In this chapter we look at some of the rules that are needed to make a hub function. Until now we have focused on the client form of the configuration file. Since the role of the client is narrow (to forward all mail to the hub), its configuration file is simple. But a hub can be a very busy machine, receiving and sending mail for many client machines, and because its role is broad, its configuration file is complex.
Fundamentally, all configuration files, simple and complex, tend to look pretty much the same. Both begin by selecting delivery agents using rule set 3 and 0. Both then process recipient or sender addresses with rule sets 3, 1 or 2, R= or S=, then 4, but the hub's rules are more complex:
The hub needs to recognize more than simple Internet-style addresses. It may need to handle UUCP-style addresses or reverse-style addresses such as those used in parts of the United Kingdom. It needs rules to convert all such addresses into a form that it can understand.
The hub needs not only to forward mail (like the client), but also to deliver it to the mail spool directory, to pipe through programs, and to form mailing lists.
The hub needs to handle all error conditions gracefully and to emit helpful and clear error messages.
The hub needs to know how to connect to many different kinds of machines worldwide.
In this chapter we explore high points of the V8 configuration files. Along the way, we also mix in rules contributed by others to help illustrate difficult concepts.
Recall that all addresses are first processed by rule set 3. Its job is to find an address among other clutter and to normalize all addresses into a form that other rules can recognize.
Recall that addresses can legally assume two forms:
address (comment) comment <address>
In the first form, sendmail strips (and saves) the parenthesized comment, then gives the naked address to rule set 3. In the second form, sendmail passes the entire address, angle brackets and all, to rule set 3.
The rules to strip the angle brackets look like this: [1]
[1] These ingenious rules were designed by LeRoy Eide, with surrounding commentary inspired by John Halleck.
S3 R$* $: <$1> Guarantee at least one <> pair R$+ <$*> <$2> Remove everything before the last < R<$*> $+ $: <$1> Remove everything after the first > R<> $@ <@> Null address to @ R<$*> $: $1 Strip remaining <>
In the following, we discuss each of these rules individually.

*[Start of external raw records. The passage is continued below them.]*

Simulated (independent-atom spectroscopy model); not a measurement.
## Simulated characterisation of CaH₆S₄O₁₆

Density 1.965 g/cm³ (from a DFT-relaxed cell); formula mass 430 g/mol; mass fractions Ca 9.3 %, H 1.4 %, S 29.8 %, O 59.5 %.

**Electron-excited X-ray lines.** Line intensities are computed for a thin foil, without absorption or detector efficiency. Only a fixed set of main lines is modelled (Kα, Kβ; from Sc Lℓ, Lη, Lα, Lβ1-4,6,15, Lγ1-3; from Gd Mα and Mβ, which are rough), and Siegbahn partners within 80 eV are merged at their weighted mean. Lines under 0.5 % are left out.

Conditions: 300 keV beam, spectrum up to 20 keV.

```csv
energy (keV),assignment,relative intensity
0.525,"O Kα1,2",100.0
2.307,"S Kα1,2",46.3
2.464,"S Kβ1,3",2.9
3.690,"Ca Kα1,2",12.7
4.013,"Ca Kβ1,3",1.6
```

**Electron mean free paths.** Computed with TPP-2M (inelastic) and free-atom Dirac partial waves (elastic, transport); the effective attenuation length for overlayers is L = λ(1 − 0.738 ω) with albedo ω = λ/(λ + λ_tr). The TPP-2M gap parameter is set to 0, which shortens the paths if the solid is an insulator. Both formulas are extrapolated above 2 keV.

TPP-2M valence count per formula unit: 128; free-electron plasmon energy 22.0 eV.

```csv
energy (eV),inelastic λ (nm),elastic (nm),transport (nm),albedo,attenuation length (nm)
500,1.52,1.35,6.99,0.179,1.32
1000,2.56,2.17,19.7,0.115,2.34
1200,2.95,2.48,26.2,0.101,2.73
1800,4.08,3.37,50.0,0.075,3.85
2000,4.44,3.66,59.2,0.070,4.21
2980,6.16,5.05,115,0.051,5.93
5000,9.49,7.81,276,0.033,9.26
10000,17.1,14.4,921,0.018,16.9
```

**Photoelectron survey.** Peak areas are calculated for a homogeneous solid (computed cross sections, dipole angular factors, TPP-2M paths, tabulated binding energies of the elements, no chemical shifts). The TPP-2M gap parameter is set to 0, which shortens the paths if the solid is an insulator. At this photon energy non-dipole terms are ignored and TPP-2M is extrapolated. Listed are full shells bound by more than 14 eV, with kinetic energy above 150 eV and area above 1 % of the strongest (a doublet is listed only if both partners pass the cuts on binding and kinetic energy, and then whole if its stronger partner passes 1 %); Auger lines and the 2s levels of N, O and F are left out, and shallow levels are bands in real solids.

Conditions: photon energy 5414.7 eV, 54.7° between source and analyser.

To find the address in addresses of the form
comment <address>
we must use rules to search for the <
and >
characters. Designing rules that do this is easier if we can
be sure that every address has at least one surrounding
angle bracket pair:
R$* $: <$1> Guarantee at least one <> pair
This rule places angle brackets around all addresses, even those
that already have them. Note that the $:
that prefixes the
RHS causes it to be executed only once.
A side benefit of this rule is that it also surrounds an empty (null) address
with angle brackets. This allows old versions of sendmail to
detect null addresses without needing to use the new (beginning with V8.7
sendmail) $@
LHS operator. We'll cover this in more detail soon.
A common problem is that of finding the address when it is deeply nested in many pairs of angle brackets. Consider an address like this:
<<<<address>>>>
Such addresses are not common but do appear every now and then as a result of overzealous users or MUAs. Another problem address looks like this:
comment <phone> <address>
Here, just noting the outermost pair of angle brackets is not sufficient because the rightmost pair contains the address.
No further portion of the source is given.